Can the dirt, grime and decay of industrial sites provide a good basis for mixed-use development? Josephine Smit finds out

Paintworks, Bristol - Verve Properties

Project

Ashley Nicholson had an ambitious plan. The director with developer Verve had around 80 projects to his credit, some commercial, some residential and almost all involving reviving old buildings in off-pitch locations. At Paintworks, he set out to apply all his knowledge to produce the perfect regeneration, create a model of best practice, and set out Verve’s stall as a developer of “heart and soul”.

The 12-acre site was an industrial estate packed with dull industrial buildings of varying ages. A combination of conversion and new build will produce a mixed-use village of around 277 homes and live/work units alongside business units housing everything from a sculptor to a dentist. The site also has a 59,000ft2 studio for television production company Endemol West. The developer has worked with architects Tooley and Foster and Acanthus Ferguson Mann, contractors Greenhill Regeneration and Bilton and Johnson, mechanical and electrical consultant Silcock Dawson, engineering consultants FMH Consulting Engineers and Engage Consult and project manager Strebor Management.

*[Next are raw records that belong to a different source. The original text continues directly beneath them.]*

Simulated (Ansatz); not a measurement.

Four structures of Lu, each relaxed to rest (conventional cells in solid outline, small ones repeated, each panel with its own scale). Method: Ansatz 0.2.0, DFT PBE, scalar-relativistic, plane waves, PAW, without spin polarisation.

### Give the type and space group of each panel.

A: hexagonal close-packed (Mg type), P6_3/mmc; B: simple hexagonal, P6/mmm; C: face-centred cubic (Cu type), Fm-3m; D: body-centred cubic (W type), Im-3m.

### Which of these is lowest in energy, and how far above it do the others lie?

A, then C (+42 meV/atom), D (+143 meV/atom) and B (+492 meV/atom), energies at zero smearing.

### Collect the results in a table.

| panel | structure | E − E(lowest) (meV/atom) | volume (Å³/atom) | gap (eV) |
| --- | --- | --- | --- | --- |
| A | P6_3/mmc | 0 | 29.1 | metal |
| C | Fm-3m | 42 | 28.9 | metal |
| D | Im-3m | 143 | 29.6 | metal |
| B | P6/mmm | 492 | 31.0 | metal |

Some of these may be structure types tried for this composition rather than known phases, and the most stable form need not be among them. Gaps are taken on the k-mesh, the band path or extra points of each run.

Phase one comprises 20 apartments and live/work units and 32 business units, plus a bar/cafe and gallery, all conversions and now complete. The first element of phase 2 was completed this year and delivered 15 business units. The second element of phase two, refurbishment of a 1930s-built administration building into seven apartments and seven business units, will be completed next year. The developer has applied for outline planning permission to develop the third and final phase of around 250 new-build homes with more commercial space and a piazza. Homes are sold as loft-style shells at prices from £125,000.

The brief

Nicholson is more interested in creating environments that work than architectural statements, more interested in the little man than big business, and, in case you hadn’t got the message already, anti-corporate. This is regeneration with attitude.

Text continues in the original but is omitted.